5.  PINAR DEL RIO, CUBA (AP).- A traveling exhibition of art donated by a U.S. philanthropist is giving Cubans outside the capital a rare chance to see works from masters such as Pablo Picasso and Andy Warhol that would normally hang in world-class galleries instead of sleepy provincial cities.
Selections from the 120-piece collection have already toured Camaguey and Holguin in the island's far-flung east and recently went on display in the western city of Pinar del Rio, known more for tobacco farms than art museums. More than a dozen works by Joan Miro, Marcel Duchamp, Camille Pissarro,
Georges Rouault, Roy Lichtenstein and others went up in the glassed lobby of a local TV station, watched over by just a few police and guards and prompting curious passers-by to pop in to see what all the fuss was about. The show was nearing the end of its tour as officials prepared this week to
dismantle it and return the works to Havana. Copyright 2011 The Associated Press.

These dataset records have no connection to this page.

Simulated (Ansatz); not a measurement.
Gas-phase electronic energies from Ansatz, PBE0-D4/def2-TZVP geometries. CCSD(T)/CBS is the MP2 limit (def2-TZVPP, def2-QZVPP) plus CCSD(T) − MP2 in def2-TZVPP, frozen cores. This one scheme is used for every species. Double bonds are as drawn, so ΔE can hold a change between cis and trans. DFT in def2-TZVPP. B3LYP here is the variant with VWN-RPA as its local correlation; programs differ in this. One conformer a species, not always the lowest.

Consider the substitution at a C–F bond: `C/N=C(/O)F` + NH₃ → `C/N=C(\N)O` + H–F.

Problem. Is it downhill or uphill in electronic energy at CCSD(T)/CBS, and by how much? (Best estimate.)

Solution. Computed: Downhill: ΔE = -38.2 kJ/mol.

6. KABUL (REUTERS).- While everyone else is worrying about Afghanistan's future, a dedicated band of men and women is gathering up its past, hoping that a growing museum collection will show the world Afghan culture is more sophisticated than the tide of news reports suggest. Kabul's rebuilt National Museum, near the haunting remains the bombed-out royal palace, is running out of secure rooms to house centuries-old Buddhas, gold and silver coins from antiquity and other rare artefacts.
Many of the museum's original pieces were broken, destroyed or stolen during the Taliban era or the civil war that preceded it in the 1990s, but some have been pieced back together and a series of archaeological digs have also unearthed new treasures. Among the fresh discoveries are a wooden Buddha dating back to the fifth century and Buddha heads made of clay and plaster. They are helping a whole nation slowly rediscover a classical past as a confluence of cultures from India to China and from Iran and central Asia to the East. The United States this year committed $5 million to building a new museum with state-of-the-art security systems and climate control features next to the
old one, so that the Hidden Treasures exhibition can finally return home. "Restoring such artefacts is essential to both Afghan identity, and the identity of our collective human experience," said Rahim B.Kanani, a U.S.-based columnist who has written extensively on Afghanistan. (Editing by Emma Graham-Harrison and Yoko Nishikawa) © Thomson Reuters 2011. All rights reserved. 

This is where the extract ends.